1. ## Population Variance.

Ok, so I messed up displaying the questions in a previous thread now. Here is the question straight from my worksheet.

For the data set s={x_1,x_2,...,x_n}

Show /sigma x^2= (\sum \frac{x_i^2}{N})-\mu x^2

Where /mu x= /frac{\sum x_i}{N}

All sums between i=1

2. ## Re: Population Variance.

Sorry, I have no clue as to how to make the website display the actual formula visually.

3. ## Re: Population Variance.

Originally Posted by Joyeux
Ok, so I messed up displaying the questions in a previous thread now. Here is the question straight from my worksheet.

For the data set $s={x_1,x_2,...,x_n}$

Show $\sigma_x^2= (\sum \frac{x_i^2}{N})-\mu_x^2$

Where $\mu_x= \frac{\sum x_i}{N}$

All sums between i=1
Hi Joyeux!

I took the liberty to make your formulas work.
If you click Reply with quote, you'll be able to see what I did.
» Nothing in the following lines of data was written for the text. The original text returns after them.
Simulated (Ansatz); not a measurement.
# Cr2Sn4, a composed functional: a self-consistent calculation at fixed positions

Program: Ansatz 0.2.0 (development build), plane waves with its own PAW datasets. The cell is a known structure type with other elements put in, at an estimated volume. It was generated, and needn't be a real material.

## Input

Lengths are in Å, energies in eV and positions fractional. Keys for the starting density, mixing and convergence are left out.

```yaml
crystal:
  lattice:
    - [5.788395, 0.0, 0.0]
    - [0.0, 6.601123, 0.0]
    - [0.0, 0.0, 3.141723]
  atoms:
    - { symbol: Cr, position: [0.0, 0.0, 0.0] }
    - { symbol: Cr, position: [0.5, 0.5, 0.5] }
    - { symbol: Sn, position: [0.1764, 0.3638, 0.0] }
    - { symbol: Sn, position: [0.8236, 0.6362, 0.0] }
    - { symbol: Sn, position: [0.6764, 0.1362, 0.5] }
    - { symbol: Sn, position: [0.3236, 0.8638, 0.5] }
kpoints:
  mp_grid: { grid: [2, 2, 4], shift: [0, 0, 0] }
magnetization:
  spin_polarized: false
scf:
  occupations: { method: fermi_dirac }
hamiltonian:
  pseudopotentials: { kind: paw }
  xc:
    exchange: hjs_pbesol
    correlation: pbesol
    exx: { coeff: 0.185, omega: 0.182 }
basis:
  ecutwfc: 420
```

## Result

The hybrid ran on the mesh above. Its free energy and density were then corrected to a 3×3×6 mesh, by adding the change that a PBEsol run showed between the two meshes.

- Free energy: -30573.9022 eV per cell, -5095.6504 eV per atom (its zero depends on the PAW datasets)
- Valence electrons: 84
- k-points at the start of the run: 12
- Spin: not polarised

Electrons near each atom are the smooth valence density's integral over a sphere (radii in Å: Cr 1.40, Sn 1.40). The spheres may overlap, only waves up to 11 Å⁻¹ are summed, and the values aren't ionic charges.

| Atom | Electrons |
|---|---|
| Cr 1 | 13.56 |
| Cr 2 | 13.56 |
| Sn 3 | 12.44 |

I suspect you are supposed to start with the definition of variance.

$\sigma_x^2= \frac{\sum (x_i - \mu_x)^2}{N}$

Can you simplify this?

4. ## Re: Population Variance.

I don't think that is what the question is asking, the question right after that one in the sheet asks for that. This one is just to substitute the /mu x into the first equation and simply to get the equation displayed.

6. ## Re: Population Variance.

From the definition of variance which Serena gave

$\sigma_x^2= \frac{\sum (x_i - \mu_x)^2}{N}$

Expand the squared values
$\sigma_x^2= \sum \frac{x_i^2- 2x_i\mu_x+\mu_x^2}{N}$

$\sigma_x^2= \sum \frac{x_i^2}{N}- \sum \frac{2x_i\mu_x}{N}+\sum \frac{\mu_x^2}{N}$

Use what you are given to simplify this.

Note: Since $\mu_x$ does not change with i

$\sum \mu_x= N\mu_x$

7. ## Re: Population Variance.

How do I get from

This: /sigma x^2= (\sum \frac{x_i^2}{N})-(\frac {\sum x_i}{N})^2

To this: /sigma x^2= (\sum \frac{x_i^2}{N})-\mu x^2